+++*

Symbolic Forest

A homage to loading screens.

Blog

Statistics and probability

In which we think about flooding and chance

In the summer, we had big floods up here, worse floods than anyone in this village could remember. It was, apparently, a once in fifty years event.

Now: we’ve got floods again, six months later. Maybe not a once in fifty years event, true, but let’s say (for the sake of argument) that this is a once-in-twenty-five year flood.

Maths time: in any 6 months, your chance of having a 1-in-50 year flood is 1/100. 1/50 for the more likely 25-year flood. The chance of having both, though, is those numbers multiplied together. 1 in 5000. Which doesn’t, at face value, look like a particularly big number; but that’s because we’re not great at judging magnitude. Something that has that chance of happening within 6 months should, on average, have happened once in the last 2,500 years. That’s once, since the start of the Iron Age.*

The problem with probability, though, is that you can’t say: this will definitely only happen once. It could happen three times within a week,** and still be within the bounds of probability. It could still happen, within the rules of our simple model; it is just highly unlikely to happen. If it does, you’ve just seen something amazing, but it doesn’t necessarily mean that your starting figures are off. On the other hand: if something happens that, according to your figures, is highly unlikely, it does make more sense sometimes to decide that the numbers you’re basing your statistics on are out of date. Suddenly, big floods aren’t rare any more.

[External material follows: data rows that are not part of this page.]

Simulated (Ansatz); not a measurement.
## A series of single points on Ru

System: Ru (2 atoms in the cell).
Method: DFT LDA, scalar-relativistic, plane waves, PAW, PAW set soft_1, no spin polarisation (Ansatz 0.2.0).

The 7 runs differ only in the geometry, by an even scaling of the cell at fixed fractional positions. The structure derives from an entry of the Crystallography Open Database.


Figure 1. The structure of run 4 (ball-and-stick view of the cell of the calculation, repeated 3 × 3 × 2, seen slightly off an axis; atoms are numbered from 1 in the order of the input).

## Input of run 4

* slightly more than once, to be honest, because the Iron Age started about 2,700 years ago.

** Hull was flooded twice, 14 days apart, in summer 2007. Some of the floodwaters in unimportant places, such as verges and parks, still hadn’t drained from the first flood when the second (and worse) flood came. That, though, means that normal “multiply the two numbers together” probabilities don’t work. The two floods weren’t independent of each other, because of all that water lying about, so the probability of the second was rather lower than it would have been.